New Limits on Distributed Quantum Advantage: Dequantizing Linear Programs

TL;DR

This paper establishes that quantum algorithms do not outperform classical algorithms for linear programs in distributed computing, and demonstrates a separation between quantum and classical models for certain local problems.

Contribution

It proves the absence of quantum advantage for linear programs in the distributed LOCAL model and shows a separation between quantum-LOCAL and classical SLOCAL models for specific problems.

Findings

No quantum advantage for linear programs in distributed settings.

Classical lower bounds for linear programs hold in quantum-LOCAL.

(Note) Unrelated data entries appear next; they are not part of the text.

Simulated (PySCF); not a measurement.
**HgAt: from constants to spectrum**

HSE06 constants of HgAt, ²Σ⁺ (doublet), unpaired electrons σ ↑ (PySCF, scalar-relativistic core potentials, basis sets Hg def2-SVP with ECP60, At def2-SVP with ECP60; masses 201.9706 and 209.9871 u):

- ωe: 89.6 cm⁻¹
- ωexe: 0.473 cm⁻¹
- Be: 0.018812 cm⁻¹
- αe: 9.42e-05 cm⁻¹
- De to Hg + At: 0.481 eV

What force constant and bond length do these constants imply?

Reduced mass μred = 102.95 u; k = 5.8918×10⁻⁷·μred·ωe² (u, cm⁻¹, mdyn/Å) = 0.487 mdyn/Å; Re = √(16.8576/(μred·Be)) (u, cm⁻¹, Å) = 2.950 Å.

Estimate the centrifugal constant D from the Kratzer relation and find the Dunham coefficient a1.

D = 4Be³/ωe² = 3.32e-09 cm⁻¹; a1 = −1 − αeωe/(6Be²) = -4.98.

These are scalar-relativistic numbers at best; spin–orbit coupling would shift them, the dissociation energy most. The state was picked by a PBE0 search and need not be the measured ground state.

Quantum-LOCAL is weaker than classical SLOCAL for some problems.

Abstract

In this work, we give two results that put new limits on distributed quantum advantage in the context of the LOCAL model of distributed computing. First, we show that there is no distributed quantum advantage for any linear program. Put otherwise, if there is a quantum-LOCAL algorithm $\mathcal{A}$ that finds an $\alpha$-approximation of some linear optimization problem $\Pi$ in $T$ communication rounds, we can construct a classical, deterministic LOCAL algorithm $\mathcal{A}'$ that finds an $\alpha$-approximation of $\Pi$ in $T$ rounds. As a corollary, all classical lower bounds for linear programs, including the KMW bound, hold verbatim in quantum-LOCAL. Second, using the above result, we show that there exists a locally checkable labeling problem (LCL) for which quantum-LOCAL is strictly weaker than the classical deterministic SLOCAL model. Our results extend from quantum-LOCAL also to finitely dependent and non-signaling distributions, and one of the corollaries of our work is that the non-signaling model and the SLOCAL model are incomparable in the context of LCL problems: By prior work, there exists an LCL problem for which SLOCAL is strictly weaker than the non-signaling model, and our work provides a separation in the opposite direction.